MGL and the Macquarie Group trade in foreign exchange, interest rate, commodity, bullion, energy, securities and other
markets and is an active price maker in the derivatives market.  Certain financial instruments that MGL and/or the
Macquarie Group hold and contract to which they are a party are increasingly complex, as the Macquarie Group employ
structured products to benefit their clients and themselves, and these complex structured products often do not have
readily available markets to access in times of liquidity stress.  The Macquarie Group may incur losses as a result of
decreased market prices for products they trade, which decreases the valuation of their trading and investment positions,
including their interest rate and credit products, currency, commodity and equity positions. 
 
In addition, reductions in the level of prices in the equity markets or increases in interest rates may reduce the value of
their clients' portfolios, which in turn may reduce the fees MGL and the Macquarie Group earn for managing assets in
certain parts of their business. Increases in interest rates or attractive conditions in other investments could cause
MGL's and the Macquarie Group's clients to transfer their assets out of their funds or other products. 
 
Defaults by one or more other large financial institutions or counterparties could adversely affect financial markets
generally. 
 
The commercial soundness of many financial institutions may be closely interrelated as a result of credit, trading,
clearing or other relationships among financial institutions. As a result of, and in light of, recent significant
volatility in the financial sector and the capital markets, concerns about, or a default by, one or more institutions or by
a sovereign could lead to market-wide liquidity problems, losses or defaults by other institutions globally that may
further affect MGL and the Macquarie Group.  This is sometimes referred to as "systemic risk" and may adversely affect
financial intermediaries, such as clearing agencies, clearing houses, banks, securities firms, hedge funds and exchanges
that MGL and the Macquarie Group interacts with on a daily basis.  These risks may impact the value of financial
instruments and other financial assets that are carried at fair market value by the Macquarie Group or the Macquarie
Group's ability to deal in those assets.  If these risks eventuate, they may have an impact on MGL's and/or the Macquarie
Group's results, financial condition and prospects. 
 
An increase in the failure of third parties to honour their commitments in connection with MGL's and the Macquarie Group's
trading, lending and other activities, including funds that they manage, may adversely impact their business. 
 
MGL and the Macquarie Group are exposed to the potential for credit-related losses that can occur as a result of an
individual, counterparty or issuer being unable or unwilling to honour its contractual obligations.  MGL and the Macquarie
Group are also exposed to potential concentration risk arising from large individual exposures or groups of exposures. 
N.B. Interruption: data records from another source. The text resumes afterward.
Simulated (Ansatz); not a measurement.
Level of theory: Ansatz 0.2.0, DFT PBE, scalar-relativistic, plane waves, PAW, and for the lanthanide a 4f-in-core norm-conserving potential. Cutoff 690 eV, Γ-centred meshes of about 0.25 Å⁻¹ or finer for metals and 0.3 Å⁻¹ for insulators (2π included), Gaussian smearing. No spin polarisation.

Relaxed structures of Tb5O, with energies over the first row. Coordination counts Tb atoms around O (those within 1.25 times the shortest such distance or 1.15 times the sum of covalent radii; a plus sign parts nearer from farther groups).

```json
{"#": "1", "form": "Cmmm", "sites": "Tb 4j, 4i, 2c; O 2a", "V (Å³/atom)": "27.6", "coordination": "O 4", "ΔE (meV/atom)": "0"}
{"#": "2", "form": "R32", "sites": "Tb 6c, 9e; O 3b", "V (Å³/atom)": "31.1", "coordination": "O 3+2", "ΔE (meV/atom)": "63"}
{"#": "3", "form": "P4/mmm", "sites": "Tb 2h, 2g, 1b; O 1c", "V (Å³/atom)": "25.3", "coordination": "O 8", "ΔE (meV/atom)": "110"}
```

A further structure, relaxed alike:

Like any financial services organisation, MGL and the Macquarie Group assume counterparty risk in connection with their
lending, trading, derivatives and other businesses where they rely on the ability of a third party to satisfy their
financial obligations to it on a timely basis.  The resulting credit exposure will depend on a number of factors, including
declines in the financial condition of the counterparty, the value of property MGL and the Macquarie Group hold as
collateral and the market value of the counterparty instruments and obligations MGL and the Macquarie Group holds. 
 
Credit losses can and have resulted in financial services organisations realising significant losses and in some cases
failing altogether.  To the extent MGL's and the Macquarie Group's credit exposure increases, it could have an adverse
effect on their business and profitability if material unexpected credit losses occur.  MGL and the Macquarie Group are
also subject to the risk that their rights against third parties may not be enforceable in all circumstances, which may
also adversely impact the Macquarie Group's business and profitability. 
 
Credit constraints of purchasers of MGL and the Macquarie Group's investment assets or on their clients may impact their
income. 
 
Historically, a portion of MGL and the Macquarie Group's income has been generated from the sale of assets to third
parties, including their funds. If buyers are unable to obtain financing to purchase assets that MGL and the Macquarie
Group currently hold or purchase with the intention to sell in the future, they may be required to hold investment assets
for a longer period of time than they historically have or may sell these assets at lower prices than they historically
would have expected to achieve, which may lower MGL's and the Macquarie Group's rate of return on these investments and
require funding for periods longer than they have anticipated. 
 
Failure of MGL or the Macquarie Group to maintain their credit ratings could adversely affect its cost of funds, liquidity,
competitive position and access to capital markets. 
 
The credit ratings assigned to certain Macquarie Group entities, including MGL, by rating agencies are based on an
evaluation of a number of factors, including the Macquarie Group's ability to maintain a stable and diverse earnings
stream, strong capital ratios, strong credit quality and risk management controls, funding stability and security,
disciplined liquidity management and its key operating environments, including the availability of systemic support in
Australia. In addition, a credit rating downgrade could be driven by the occurrence of one or more of the other risks
identified in this section or by other events that are not related to the Macquarie Group. 
 
If these Macquarie Group entities fail to maintain their current credit ratings, this could (i) adversely affect MGL's or
the Macquarie Group's cost of funds and related margins, liquidity, competitive position, the willingness of counterparties
to transact with the Macquarie Group and its ability to access capital markets or (ii) trigger MGL's or a Macquarie Group
entity's obligations under certain bilateral provisions in some of its trading and collateralised financing contracts. 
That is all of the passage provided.